Palmer's plan had brought with it economy as well as safety and speed. Before 1784 the annual allowance for carrying the mails was 4l to 8l. a mile; in 1792 the terms for the conveyance of mails were exemption from tolls and an annual allowance of rather over 3l. a mile. Palmer had estimated the total cost of his plan at 30,000l. a year; the actual cost was slightly over 12,000l. (Joyce, History of the Post Office, p. 290). Before 1784 there had been constant robbery of the mails, involving great expense in prosecutions; from 1784 to 1792 no mail-coach was stopped or robbed. In 1788 no less than 320 towns which had formerly had a post thrice a week had one daily. The speed had been increased from five or six miles to seven miles an hour, in spite of badly made and hilly roads; and the old and unsatisfactory coaches had all been replaced by 1792 by coaches supplied by a patentee named Besant (ib. pp. 282-3). Honours came to Palmer from many quarters. He had been presented with the freedom of Liverpool, York, Hull, Chester, Macclesfield, Edinburgh, Ennis, Aberdeen, Perth, Glasgow, Gloucester, Inverness, and other towns; tokens had been struck in his honour, and a silver cup given him by the Glasgow chamber of commerce; this was presented in 1875 to the Bath corporation by his granddaughter (Malet, Annals of the Road', p. 29). Palmer would have held a higher position as a postal reformer if he had aimed at cheapening postage instead of merely so improving the service as to justify increased rates.
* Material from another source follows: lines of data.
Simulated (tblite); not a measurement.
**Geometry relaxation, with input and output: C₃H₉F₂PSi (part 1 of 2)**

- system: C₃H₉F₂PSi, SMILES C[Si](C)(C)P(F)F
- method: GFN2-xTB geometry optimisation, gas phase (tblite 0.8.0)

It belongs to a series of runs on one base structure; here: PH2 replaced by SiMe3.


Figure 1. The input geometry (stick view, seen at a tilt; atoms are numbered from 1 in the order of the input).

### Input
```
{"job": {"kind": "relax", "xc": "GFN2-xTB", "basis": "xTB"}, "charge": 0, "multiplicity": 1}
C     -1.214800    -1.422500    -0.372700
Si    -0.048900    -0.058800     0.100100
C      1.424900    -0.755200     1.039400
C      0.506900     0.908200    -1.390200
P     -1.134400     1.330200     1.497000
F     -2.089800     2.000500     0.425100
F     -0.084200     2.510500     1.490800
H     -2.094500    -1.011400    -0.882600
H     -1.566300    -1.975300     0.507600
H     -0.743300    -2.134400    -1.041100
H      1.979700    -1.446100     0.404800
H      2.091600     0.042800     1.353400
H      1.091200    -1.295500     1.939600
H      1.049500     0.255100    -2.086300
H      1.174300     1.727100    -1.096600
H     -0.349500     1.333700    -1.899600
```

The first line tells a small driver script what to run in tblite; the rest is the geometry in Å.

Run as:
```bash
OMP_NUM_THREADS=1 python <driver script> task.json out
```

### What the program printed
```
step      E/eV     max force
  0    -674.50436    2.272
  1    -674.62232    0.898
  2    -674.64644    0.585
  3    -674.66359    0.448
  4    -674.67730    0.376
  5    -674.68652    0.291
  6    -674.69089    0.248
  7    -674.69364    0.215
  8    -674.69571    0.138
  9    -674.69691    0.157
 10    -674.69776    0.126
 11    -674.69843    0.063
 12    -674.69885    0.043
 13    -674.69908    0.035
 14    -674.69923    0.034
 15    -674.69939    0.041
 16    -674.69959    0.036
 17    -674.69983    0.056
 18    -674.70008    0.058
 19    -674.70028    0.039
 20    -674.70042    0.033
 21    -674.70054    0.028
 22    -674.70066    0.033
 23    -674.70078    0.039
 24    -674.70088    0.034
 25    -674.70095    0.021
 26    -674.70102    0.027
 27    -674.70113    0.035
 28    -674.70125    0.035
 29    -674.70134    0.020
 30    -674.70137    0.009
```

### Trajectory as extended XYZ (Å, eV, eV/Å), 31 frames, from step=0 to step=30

Palmer had given up the management of the Bath Theatre in 1785, appointing others to carry on that business, as well as a large spermaceti manufactory in Bath which belonged to him (Notes and Queries, 5th ser. vi. 514-15). In 1796, and again in 1809, he was chosen mayor of Bath, and while occupying that position published a circular letter, proposing a general subscription for the public service. He himself gave liberally, and his wife's relatives, the Longs, contributed three thousand guineas (Annual Biography, 1820, p. 72). Palmer was chosen M.P. for Bath in 1801, 1802, 1806, and 1807; but he accepted the Chiltern Hundreds in 1808, when his son, Charles Palmer (1777-1851) (see below), was elected in his place.

From 1794 Palmer pressed his grievances connected with the post office upon the treasury. A committee of the house reported in Palmer's favour in 1799, but his claims to remuneration beyond his pension of 3,000l. were overruled by Pitt's government. After Pitt's death the question was reopened, the agitation being henceforth mainly conducted by the claimant's son Charles. Finally, in 1813, Lord Liverpool's government introduced a bill for the payment to Palmer of 50,000l. from the consolidated fund without any fee or deduction, and without affecting the pension of 3,000l. a year granted in 1798. This bill (53 Geo. Ill, cap. 157), the fourth which had been introduced, was read a third time in the commons on 14 July 1813, and was at once accepted by the lords, who thus brought to a close a struggle which had cost Palmer 13,000l.

Palmer died at Brighton on 16 Aug. 1818. His remains were conveyed to Bath, and laid in the abbey church in the presence of the mayor and corporation; but there is no inscription. Palmer married, on 2 Nov. 1786, Miss Pratt, probably a relative of his friend, Lord Camden (Gent. Mag. 1786, ii. 995); but this must have been a second marriage, for in 1788 he described himself as having six children, and his eldest son was born in 1777. Besides his eldest son, Charles, a son John became a captain in the navy, while a third son, Edmund Palmer, C.B., also in the navy, distinguished himself in 1814 by capturing a French frigate, and married a niece of Lord St. Vincent. This lady had in her possession (1864) a painting of her father-in-law——a man of heroic size——by Gainsborough.

Charles Palmer (1777-1851), the eldest son, born at Weston near Bath on 6 May 1777, was educated at Eton and Oriel College, Oxford, and entered the army as cornet in the 10th dragoons in May 1796. He served during the whole of the Peninsular war with his regiment, of which he acted as lieutenant-colonel from May 1810 to November 1814. The prince regent appointed him one of his aides-de-camp on 8 Feb. 1811, and he held the appointment until he was promoted major-general on 27 May 1825. He represented Bath in the whig interest from 1808 to 1826, and again from 1830 to 1837. He was a large vine-grower in the Gironde, and became, upon his father's death, the proprietor of the Bath theatre. He died on 17 April 1851, having married Mary Elizabeth, eldest daughter of John Thomas Atkins of Hunterscombe House, Buckinghamshire. He printed a 'Speech on the State of the Nation on the Third Reading of the Reform Bill,' 1832 (Royal Military Calendar, 1820, iv. 243; Smith, Parliaments of England, 1844, i. 27-28; Gent, Mag. 1851, ii. 92).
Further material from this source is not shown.